Much ado about metadata
Metadata is critical to many areas of information management. David McGrath, a Sydney-based solicitor with extensive industry experience, looks at a significent international judgement relating to metadata and ediscovery.
Without careful management of metadata, searching a library of documents becomes the equivalent of looking for the proverbial needle in a haystack.
Imagine what it would be like if you had to hunt through 3000 pages of documents and/or emails without any metadata to help you sort between them. This was the situation facing a plaintiff in a recent US Court case, after the defendant’s legal team ignored an FOI production protocol request.
Their actions earning a stinging rebuke from Federal Court Judge Shira Scheindlin, who then imposed her own ediscovery-style production protocol.
The importance of the “National Day Laborer decision”, as it is now known, extends beyond the borders of the US and has many implications for the form in which ediscovery is given as well as “discoverability” of metadata.

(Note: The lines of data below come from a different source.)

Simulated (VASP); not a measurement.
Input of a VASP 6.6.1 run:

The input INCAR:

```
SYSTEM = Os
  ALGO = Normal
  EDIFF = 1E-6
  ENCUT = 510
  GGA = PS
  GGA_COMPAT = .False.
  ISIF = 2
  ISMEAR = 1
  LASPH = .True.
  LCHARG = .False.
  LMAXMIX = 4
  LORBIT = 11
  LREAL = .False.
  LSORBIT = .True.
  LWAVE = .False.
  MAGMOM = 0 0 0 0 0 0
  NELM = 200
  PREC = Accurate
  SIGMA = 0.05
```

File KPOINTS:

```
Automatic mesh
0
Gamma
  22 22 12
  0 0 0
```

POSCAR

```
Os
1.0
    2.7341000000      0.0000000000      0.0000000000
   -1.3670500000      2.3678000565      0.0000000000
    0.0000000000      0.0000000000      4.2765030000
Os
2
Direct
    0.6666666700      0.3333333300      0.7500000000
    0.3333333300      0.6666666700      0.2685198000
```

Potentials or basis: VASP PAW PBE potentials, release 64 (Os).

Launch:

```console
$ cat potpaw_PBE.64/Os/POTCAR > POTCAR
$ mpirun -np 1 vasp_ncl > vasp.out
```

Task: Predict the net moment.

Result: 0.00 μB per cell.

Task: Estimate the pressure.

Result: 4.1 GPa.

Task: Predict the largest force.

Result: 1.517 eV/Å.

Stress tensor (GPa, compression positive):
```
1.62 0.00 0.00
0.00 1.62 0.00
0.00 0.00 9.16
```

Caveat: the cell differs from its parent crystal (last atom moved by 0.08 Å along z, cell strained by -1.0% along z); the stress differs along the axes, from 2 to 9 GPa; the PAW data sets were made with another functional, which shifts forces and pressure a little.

The case involved eight “day labourers” (casual workers) who alleged they were the victims of racial profiling and anti-immigrant sentiment after being picked up by a police officer posing as a contractor offering work in 2006. After the men entered the officer's van, they were driven a few blocks and turned over to US Immigration and Customs Enforcement (ICE) agents.
So what was all the fuss about metadata? Following an FOI request to the US Immigration and Customs Enforcement Agency, 3000 pages had been handed over with countless more to follow.
The scanned documents were provided as five PDF files, but the problem was the production protocol requested by the plaintiff’s lawyers was completely ignored.. The result was that the judge found that the format in which the documents were produced was both ‘unusable’ and ‘significantly degraded’ in terms of efficient review by the plaintiffs. For a hard copy comparison, imagine dealing with a large bundle, of say 10 boxes of documents. These have been collated in a series of folders with an index complete with volume, document and even page numbering.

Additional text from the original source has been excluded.